Today in education there are many individuals that need laws that are implemented under the IDEA (Individuals with Disabilities Education Act), which is enforced by Public Law 94-142. This act implements certain plans that individuals with disabilities can use to help them with their special needs within a classroom. The Individualized Family Service Plan (IFSP), the Individualized Education Plan (IEP) and the 504 plan all have many some things in common. However there are also many differences that these three plans have. The IFSP enforced by Public Law 99-457, is a plan that is targeted for children ages zero to two.
The IFSP is created around the family’s specific concerns of their child and his or her disability. The IFSP is supposed to facilitate the development of the child and help the family to be able to develop the child too. Through the IFSP, the family and service providers work together to plan, implement and evaluate services that help the family with its concerns for their child. The services provided by the IFSP must be provided in the child’s natural environment such as their home. The IFSP should be developed within forty-five days of the referral.

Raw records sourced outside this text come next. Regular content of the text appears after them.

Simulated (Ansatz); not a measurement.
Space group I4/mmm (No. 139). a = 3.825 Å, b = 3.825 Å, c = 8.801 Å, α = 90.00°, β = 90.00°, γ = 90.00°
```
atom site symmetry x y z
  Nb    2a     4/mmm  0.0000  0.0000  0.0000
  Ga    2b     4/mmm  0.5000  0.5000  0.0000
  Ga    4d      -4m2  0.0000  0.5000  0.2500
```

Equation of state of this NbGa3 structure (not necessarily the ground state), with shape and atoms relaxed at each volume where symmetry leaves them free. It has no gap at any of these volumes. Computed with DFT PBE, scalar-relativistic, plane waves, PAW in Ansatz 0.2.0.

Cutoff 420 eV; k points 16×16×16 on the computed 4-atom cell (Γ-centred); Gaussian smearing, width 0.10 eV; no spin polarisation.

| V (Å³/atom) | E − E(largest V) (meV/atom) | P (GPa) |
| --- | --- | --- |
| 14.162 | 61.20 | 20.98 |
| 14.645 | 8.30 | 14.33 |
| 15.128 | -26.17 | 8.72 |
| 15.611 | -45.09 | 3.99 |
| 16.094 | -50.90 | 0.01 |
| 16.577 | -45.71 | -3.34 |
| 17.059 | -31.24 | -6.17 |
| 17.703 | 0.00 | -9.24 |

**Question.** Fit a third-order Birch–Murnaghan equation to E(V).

Once the IFSP has been implemented it must be reviewed at least every six months to help ensure that the child is on track with the current plan. The IFSP is enforced through part C of the IDEA. According to this part of the IDEA, the IFSP shall be in writing and contain statements of the family’s resources, the child’s current level of development, the major goals being attempted to achieve, the environment where the services will be provided and the projected date that the services will begin to be implemented. The area that the IFSP has in common with the 504 plan is that they both address physical and mental limitations.
Also the IFSP and 504 plans prohibit discrimination in educational and employment environments that receive federal funding. The 504 plan enforced by Public Law No. 93-112, is eligible to people of all ages that have a mental or physical limitation. They help give access to anything related to helping better education. For example if a person is deaf the 504 plan will help provide hearing devices. Another example would be when a person is in a wheelchair the plan would help to ensure there are ramps so that the person can access the classroom. Unlike the IEP and the IFSP, the 504 does not require parental permission to enact.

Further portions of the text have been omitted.